Tuesday Teaching Topic: Teaching Ignorance

“Tuesday Teaching Topic,” or TTT, is a regular series featuring some question or discussion topic related to teaching, often at the meta level. If you have suggestions for a TTT or would like to write one yourself, please write to Kamran Swanson at kamranswanson@gmail.com, or bswanson1@ccc.edu. 

“The larger the island of knowledge grows, the longer the shoreline — where knowledge meets ignorance — extends. The more we know, the more we can ask. Questions don’t give way to answers so much as the two proliferate together. Answers breed questions. Curiosity isn’t merely a static disposition but rather a passion of the mind that is ceaselessly earned and nurtured.” (a paraphrase of an analogy by Michael Smithson, social scientist at Australian National University) http://www.nytimes.com/2015/08/24/opinion/the-case-for-teaching-ignorance.html?_r=2

Many of us, and certainly many of our students, believe we are in the business of expanding knowledge in its various forms: facts, data, skills, perspectives, analysis, argument, etc. But how often do we talk about dealing with ignorance?

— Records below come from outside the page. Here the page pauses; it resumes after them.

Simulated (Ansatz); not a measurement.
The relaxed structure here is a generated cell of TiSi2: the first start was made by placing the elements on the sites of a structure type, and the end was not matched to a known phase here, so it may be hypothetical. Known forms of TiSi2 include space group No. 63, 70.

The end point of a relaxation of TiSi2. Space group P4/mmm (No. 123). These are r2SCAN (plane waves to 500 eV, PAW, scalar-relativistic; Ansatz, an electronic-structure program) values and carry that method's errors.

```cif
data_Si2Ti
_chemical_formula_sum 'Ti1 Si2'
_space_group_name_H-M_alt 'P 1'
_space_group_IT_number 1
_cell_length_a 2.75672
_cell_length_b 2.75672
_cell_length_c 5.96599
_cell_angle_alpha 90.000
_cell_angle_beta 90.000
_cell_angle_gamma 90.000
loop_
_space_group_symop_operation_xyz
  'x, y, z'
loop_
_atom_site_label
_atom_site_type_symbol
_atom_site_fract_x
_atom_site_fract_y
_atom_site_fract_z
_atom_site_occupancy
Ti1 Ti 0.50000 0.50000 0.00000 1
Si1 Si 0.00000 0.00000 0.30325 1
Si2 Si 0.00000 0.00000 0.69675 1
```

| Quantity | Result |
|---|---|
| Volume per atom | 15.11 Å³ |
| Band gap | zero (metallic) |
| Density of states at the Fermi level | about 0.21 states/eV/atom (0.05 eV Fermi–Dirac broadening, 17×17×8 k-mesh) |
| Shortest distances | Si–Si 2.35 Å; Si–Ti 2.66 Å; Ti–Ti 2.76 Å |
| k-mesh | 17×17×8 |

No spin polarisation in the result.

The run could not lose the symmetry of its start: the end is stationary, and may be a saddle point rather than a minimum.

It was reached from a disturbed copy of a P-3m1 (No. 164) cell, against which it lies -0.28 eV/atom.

“You’re ignorant” is a common insult nowadays. I hear students every so often describe other people as ignorant in a demeaning way. I once went on a date where the woman proudly proclaimed she was not ignorant, and hated people who were. “But we’re all ignorant about most things,” I said. “What am I possibly ignorant about?” she replied. I then moved the conversation to a number of topics on which she was totally ignorant: not just stuff that I know about, but mostly stuff I don’t know about. She became irritated, and I learned that I know very little about how to behave on a date.

Ignorance is a dirty word. But should it be? Is it our responsibility to elevate the our concept of ignorance, not as an evil, but rather as a natural and necessary yang to knowledge’s yin?


“Philosophy” is the ancient Greek word that literally means “the love of wisdom.” It was in usage for awhile before Plato and Socrates popularized the word and gave the first hefty descriptions of what the word means. “Wisdom is that sort of knowledge that is the knowledge of what we know and what we do not know.” Philosophers, I like to think, do not make it their business to introduce new knowledge, but rather to re-evaluate that which we thought was knowledge, so that our apparent knowledge can be replaced by more secure knowledge, or at least prevent rotten knowledge from clogging up a clean and productive inquiry of the world.

But while philosophy tackles this acknowledgement of our ignorance quite explicitly, every discipline has been enhanced by acknowledging its limits.

The question I’m interested in is how often our students engage in a serious discussion of ignorance. We talk about it in my philosophy classes, and when I do, almost every student is baffled by my claim that we need to acknowledge our own ignorance before we can grow our knowledge. Students give me disgusted faces, and I often hear the proclamation, “I’m not ignorant.”

As the NYTimes article I linked to described, there is a new and growing academic discipline called “agnotology,” or the formal study of not knowing. Perhaps, like “writing across the curriculum,” we should start thinking about “agnotology” across the curriculum. Many of us perhaps believe that the lesson is implicit within our teaching, but I often suspect that it is not: a very conscious, explicit, and direct exposure of our own ignorance may be precisely what our students need.

This week’s TTT question: how do you teach ignorance?

One thought on “Tuesday Teaching Topic: Teaching Ignorance

  1. Great post!
    Thing 1″
    “Ignorance is a dirty word. But should it be? Is it our responsibility to elevate the our concept of ignorance, not as an evil, but rather as a natural and necessary yang to knowledge’s yin?”

    Ignorance is only a dirty word because of the context in which it is frequently used, much like many other words that have come to mean something other than what they “literally” mean, and “literally” has been so “misused” that it too now has an officially different meaning:
    lit·er·al·ly
    ˈlidərəlē,ˈlitrəlē/
    adverb
    in a literal manner or sense; exactly.
    “the driver took it literally when asked to go straight across the traffic circle”
    synonyms: exactly, precisely, actually, really, truly; More
    informal
    used for emphasis or to express strong feeling while not being literally true.
    “I have received literally thousands of letters”

    I think acknowledging and elevating our concept of ignorance is absolutely necessary, but it’s the approach in doing so that must be done carefully when discussing with others, as the term has become so offensive in most contexts.

    Thing 2:
    “She became irritated, and I learned that I know very little about how to behave on a date.”
    It was probably never going to work out because if she couldn’t get used to this, how was she going to get used to you spitting on her when you quoted Plato? It wasn’t meant to be. Carry on as you are!